In time the UFC tempered the intensity and injuries associated with this technique by the implementation of additional rules.
As more rules and safety regulations were put in place by the UFC, and injuries to players were reduced, state laws have been passed throughout the US. Recognizing MMA as a sport and television contracts were signed allowing pay-per-view for the MMA Business.
What began as a combat event with minimal rules has evolved into a recognized and respected sport. What originally pitted competitors against each other, all to determine the most effective martial art for unarmed combat situations has blossomed into a mainstream sport with mainstream acceptance.
Today the sport of Mixed Martial Arts (MMA) as presented by UFC is so popular that pay-per-view events of the UFC, MMA events often draw a larger viewership than professional wrestling or boxing. Most of these events are sponsored through the UFC (Ultimate Fighting Championship) organization which maintains and enforces the strict rules and regulations of the sport.

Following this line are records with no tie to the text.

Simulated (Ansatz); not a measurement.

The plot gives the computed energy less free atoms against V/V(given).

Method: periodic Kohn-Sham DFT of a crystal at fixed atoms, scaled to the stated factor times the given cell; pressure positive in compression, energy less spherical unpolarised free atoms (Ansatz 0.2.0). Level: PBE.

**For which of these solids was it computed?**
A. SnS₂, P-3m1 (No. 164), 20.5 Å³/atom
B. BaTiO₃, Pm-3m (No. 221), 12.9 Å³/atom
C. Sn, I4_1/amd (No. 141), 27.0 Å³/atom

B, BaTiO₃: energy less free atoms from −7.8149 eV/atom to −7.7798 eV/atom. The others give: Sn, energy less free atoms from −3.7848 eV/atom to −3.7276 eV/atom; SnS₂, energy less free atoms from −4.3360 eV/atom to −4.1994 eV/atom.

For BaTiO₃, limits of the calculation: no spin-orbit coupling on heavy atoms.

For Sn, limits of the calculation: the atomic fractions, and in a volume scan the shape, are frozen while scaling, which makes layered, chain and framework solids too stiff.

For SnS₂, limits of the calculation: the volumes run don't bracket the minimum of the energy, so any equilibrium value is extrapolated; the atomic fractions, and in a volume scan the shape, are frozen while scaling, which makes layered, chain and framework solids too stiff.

At the present time MMA consists is based on various fighting styles from the East, West and Latin America including incorporating western wrestling, western boxing, Shootfighting, Kickboxing, Karate, Savate, Sumo, and Brazilian Jiu-Jitsu. These have been broken down into three basic styles of fighting. New techniques are classified as one of these three. The three are: striking, wrestling and submissions. Striking and wrestling are the basic foundation of most martial arts include a large amount of these techniques. These techniques are so popular because they give a combatant the basic ability to take the opponent player down to the mat which is an essential element for self defense.